I saw this post on Fetlife and after I liked it, the author reached out to me. We had a brief, but validating discussion about having a vanilla (or somewhat vanilla) partner and finding a dominant outside of marriage. I encourage anyone in a similar situation to check her profile out. She summarizes my thoughts nicely.
I’ve come to realize, in the three years that I’ve been on this journey, that what may work for you might not work for me. And that’s okay! (Yes, I know…duh. Bear with me here, I’m a slow learner.)
As a rule, I hate change. Abhor it. I like for everything to be status quo unless it has been meticulously planned out. Life, unfortunately, is messy. Shit happens. Did I know I would discover a name for my kink? Nope. Or that there was a whole community and books out there about it? Nope. Or that it would feel so damn good to stop suppressing it? Nope! Neither did I think my husband wouldn’t be into a 24/7 lifestyle, would start ignoring me, and that I would ever feel unfulfilled in a relationship. Like I said. Shit happens. So I’ve had to change my way of thinking (somewhat).

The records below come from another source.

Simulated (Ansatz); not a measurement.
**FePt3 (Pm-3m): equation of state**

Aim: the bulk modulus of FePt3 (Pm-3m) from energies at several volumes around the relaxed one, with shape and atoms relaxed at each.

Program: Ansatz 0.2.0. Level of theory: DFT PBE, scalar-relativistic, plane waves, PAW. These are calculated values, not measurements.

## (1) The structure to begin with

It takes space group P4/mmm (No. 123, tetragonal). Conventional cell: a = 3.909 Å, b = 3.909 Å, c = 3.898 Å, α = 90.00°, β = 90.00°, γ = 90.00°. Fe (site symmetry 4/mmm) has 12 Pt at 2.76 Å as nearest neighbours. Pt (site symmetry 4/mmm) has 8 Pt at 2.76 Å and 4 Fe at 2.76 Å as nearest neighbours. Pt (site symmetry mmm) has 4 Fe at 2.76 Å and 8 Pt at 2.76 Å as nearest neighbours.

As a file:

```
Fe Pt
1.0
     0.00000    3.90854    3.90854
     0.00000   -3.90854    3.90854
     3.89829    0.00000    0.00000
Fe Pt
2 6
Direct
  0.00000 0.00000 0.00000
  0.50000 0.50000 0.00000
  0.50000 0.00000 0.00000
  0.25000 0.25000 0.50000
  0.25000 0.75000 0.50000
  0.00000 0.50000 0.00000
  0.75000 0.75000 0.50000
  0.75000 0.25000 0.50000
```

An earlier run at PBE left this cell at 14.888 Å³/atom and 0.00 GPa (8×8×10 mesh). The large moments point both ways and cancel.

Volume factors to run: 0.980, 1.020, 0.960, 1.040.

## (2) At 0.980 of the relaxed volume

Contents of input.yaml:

A look back at my older posts will show you how I discovered that I was submissive, indulged (without permission) in my kinks, attempted to give it up, then finally accepted and indulged again (this time with permission). Nothing is forever but death and taxes, so who knows? In a year my kinks might change. By this time in three years Husband and I might be in a different place. Or maybe we won’t. That’s okay. I can’t plan this out. This is the one thing in my life that does not have a road map of any sort. I have no idea what will happen from one day to the next. All I can do is remain present in what’s happening today. <Insert mind being blown here>
Another thing I had to accept is that, despite a TON of people doing it, there is a stigma against having multiple partners without having a label on it. I hesitate to say that I’m polyamorous or that I have an open marriage. Both are not true. I’m allowed to play online. At any point and time, Husband retains the right to withdraw his permission. Will he? Probably not. We’re operating a lot smoother now that I’m getting what I need: guidance, structure, an outlet for stress, etc.
When you’re new, you’re desperate to fit into the pre-existing molds. Right? Look at any kink site with forums. They’re littered with questions like “Am I a submissive if I do x,y, and z?” or “Can I be a dominant if I don’t like a, b, and c?” or “Are we really Master and slave if we don’t do blah blah blah?”. At the munches I attend, there usually are a few people who are new to the scene who are asking the same questions that you find on the interwebs. We newbies are looking for the veterans to tell us that we’re 100% accepted. Flaws and all. It’s high school for the sexually depraved and we want to be with the cool kids. Everyone seems to have found their way and (because this is the internet where truths are stretched) everyone seems to be doing kink similarly.
That’s bullshit, y’all know that right?
Your mileage may vary.
The way I express my kink may be different from the way you express yours.
That is okay.
Reread the above sentence.
Chant that shit every morning if you have to while you shower.
Learn it. Live it.
Because the kink community resembles high school sometimes, people look down on things like the grey areas between labels. Go ahead and check out the 24/7 long distance and online group on Fet. I dare ya. Notice how the comments on any particular post include a few people downing long distance relationships, insinuating that online D/s can’t be real and sneering while asking how does one handle not being able to touch their Dom or sub. When I first found this group, I was so dismayed at what I was reading. Even in the kink community I couldn’t do it right! And it should be noted that Husband and I dated long distance for 4 years before moving in with each other! I’m a pro at long distance!
You know what? This little sub has decided that my kinky fucks bucket is quite empty. I’ve decided that I don’t care if people don’t like it. They don’t have to like it. Who the fuck are people anyway? Is there some kinky task force I’m not aware of? Whatever goes on in my panties is between me, Husband and my dominant.
Remember, your mileage may vary. Now go get your kink on.